Sunday, July 1, 2012

The lesson of Karbala: Hussain salvaged the New, Revolutionary Social Contract that Islam gave to Arabia in the 7th century, Islamic History

Islamic History
The lesson of Karbala: Hussain salvaged the New, Revolutionary Social Contract that Islam gave to Arabia in the 7th century
By Murtaza Razvi
Friday, 25 Dec, 2009

So what has changed since Hussain’s heroic refusal to endorse Yazid’s tyranny in 680 AD? Very little, indeed, if truth be told uncoated. Yet more than any other event in Muslim history, the spirit inherent in the tragedy of Karbala is one that defies injustice and coercion — unto death if that’s what it must take.

Repression and cruelty could not get Hussain, or indeed his survivors, to endorse the authoritarian order Yazid set out to impose. The assassination of Hussain and his companions at Karbala 61 years after the proclamation of Islam, which set a people enslaved by superstition and tribal tyranny free to bow only before one God, caused repulsion all around. It prompted a revolt in Hejaz led by Abdullah Ibn Zubair.

Yazid’s army responded by sacking Madina and laying siege to Makkah. But the flame of human dignity and independence of action, as guaranteed by the new social contract that Islam had brought to Arabia, was rekindled by the martyrs at Karbala. It consumed Yazid within three years of the atrocity, and confined his reign of terror to oblivion.
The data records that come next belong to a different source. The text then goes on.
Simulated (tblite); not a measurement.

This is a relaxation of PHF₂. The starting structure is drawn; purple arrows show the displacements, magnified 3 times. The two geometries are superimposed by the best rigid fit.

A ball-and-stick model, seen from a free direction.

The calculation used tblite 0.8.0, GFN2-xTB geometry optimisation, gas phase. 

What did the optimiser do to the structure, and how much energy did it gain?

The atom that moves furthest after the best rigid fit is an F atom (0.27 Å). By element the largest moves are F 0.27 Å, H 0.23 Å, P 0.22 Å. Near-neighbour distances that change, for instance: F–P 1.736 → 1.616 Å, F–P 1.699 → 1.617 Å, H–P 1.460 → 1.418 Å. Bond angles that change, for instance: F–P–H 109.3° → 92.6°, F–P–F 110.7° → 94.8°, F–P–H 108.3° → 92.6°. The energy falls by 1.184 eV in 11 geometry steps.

What survived in the hearts and minds of the people was Hussain’s refusal to endorse rule by terror. And that indeed is divine justice in action. Hypocrites and tyrants (kufi-o-shami) will come and go, as Iqbal says, but the perpetual reality (haqiqat-i-abadi), the spirit of defiance in the face of coercion that is Hussain, shall remain. The vanquished of yore is the hero of history and the historical victor has become synonymous with tyranny.